May 16 Monday – At the Hotel Metropole in Vienna, Austria, Sam wrote to Mollie Clemens.
The “boy-picture holding the printers’ stick”—I remember it well. It was a daguerrotype. I destroyed it in Pamela’s house in St Louis in the spring of 1861 [Note: Sam did not destroy all copies of the picture, which the MTP puts a Nov. 29, 1850 date on and the photographer as G.H. Jones]
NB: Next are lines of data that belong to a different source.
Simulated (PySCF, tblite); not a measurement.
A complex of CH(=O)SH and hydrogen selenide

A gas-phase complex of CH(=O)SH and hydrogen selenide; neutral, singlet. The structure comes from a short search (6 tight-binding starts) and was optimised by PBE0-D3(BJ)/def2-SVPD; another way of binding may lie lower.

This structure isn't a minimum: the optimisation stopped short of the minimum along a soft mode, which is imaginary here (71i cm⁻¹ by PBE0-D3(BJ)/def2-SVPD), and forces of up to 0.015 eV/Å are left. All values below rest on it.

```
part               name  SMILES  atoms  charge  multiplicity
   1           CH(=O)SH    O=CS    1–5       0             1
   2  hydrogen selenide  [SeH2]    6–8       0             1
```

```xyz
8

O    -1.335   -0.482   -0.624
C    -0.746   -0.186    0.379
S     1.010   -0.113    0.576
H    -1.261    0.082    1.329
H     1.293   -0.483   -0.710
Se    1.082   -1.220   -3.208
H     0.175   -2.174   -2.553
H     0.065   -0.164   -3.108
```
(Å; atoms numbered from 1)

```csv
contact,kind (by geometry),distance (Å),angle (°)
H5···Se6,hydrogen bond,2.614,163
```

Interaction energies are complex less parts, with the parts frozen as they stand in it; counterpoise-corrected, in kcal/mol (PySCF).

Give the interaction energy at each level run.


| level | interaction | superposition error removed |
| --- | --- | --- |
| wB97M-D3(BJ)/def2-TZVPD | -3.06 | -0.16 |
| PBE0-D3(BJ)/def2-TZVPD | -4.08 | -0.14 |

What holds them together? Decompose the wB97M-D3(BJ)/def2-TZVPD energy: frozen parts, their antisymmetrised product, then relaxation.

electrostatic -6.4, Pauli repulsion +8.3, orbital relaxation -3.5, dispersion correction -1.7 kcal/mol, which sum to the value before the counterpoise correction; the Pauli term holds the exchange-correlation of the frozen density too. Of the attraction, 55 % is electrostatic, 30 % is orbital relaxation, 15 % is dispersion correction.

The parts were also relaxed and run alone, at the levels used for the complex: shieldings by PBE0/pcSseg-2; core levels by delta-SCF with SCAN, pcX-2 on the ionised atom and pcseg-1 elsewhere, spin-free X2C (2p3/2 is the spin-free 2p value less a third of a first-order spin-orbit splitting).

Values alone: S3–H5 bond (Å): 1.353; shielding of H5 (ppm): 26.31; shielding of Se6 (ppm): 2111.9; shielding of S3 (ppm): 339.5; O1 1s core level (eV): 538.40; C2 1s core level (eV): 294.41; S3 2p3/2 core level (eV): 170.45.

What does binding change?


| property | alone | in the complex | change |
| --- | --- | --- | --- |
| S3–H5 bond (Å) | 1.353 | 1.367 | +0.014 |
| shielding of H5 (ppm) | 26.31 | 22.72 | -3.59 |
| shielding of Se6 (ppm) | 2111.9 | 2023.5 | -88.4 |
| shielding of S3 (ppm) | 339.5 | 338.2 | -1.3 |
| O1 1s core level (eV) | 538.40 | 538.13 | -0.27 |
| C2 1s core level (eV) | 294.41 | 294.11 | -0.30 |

The Clemens family was “in a turmoil of trunk-packing” to go to Kaltenleutgeben (on May 20), where they had rented a “furnished house at economical cost for the summer.” Sam then related that the French and Germans were in sympathy with Spain in the impending war (declared by Spain on May 25), but that it didn’t affect them because their “Austrian friends & acquaintances discuss the war…in a self-possessed and rational way…without harmful results.” Sam wrote he hadn’t discovered “the least change” in the atmosphere, which had always been friendly [MTP]. Note: this is clearly a reply to a letter from Mollie (not extant), likely written earlier in the month.
Sam also sent a postcard bearing his photo and aphorism to an unidentified person: “It is best to tell the truth when we cannot think of anything better. Truly Yours / Mark Twain / May 19/98” [MTP].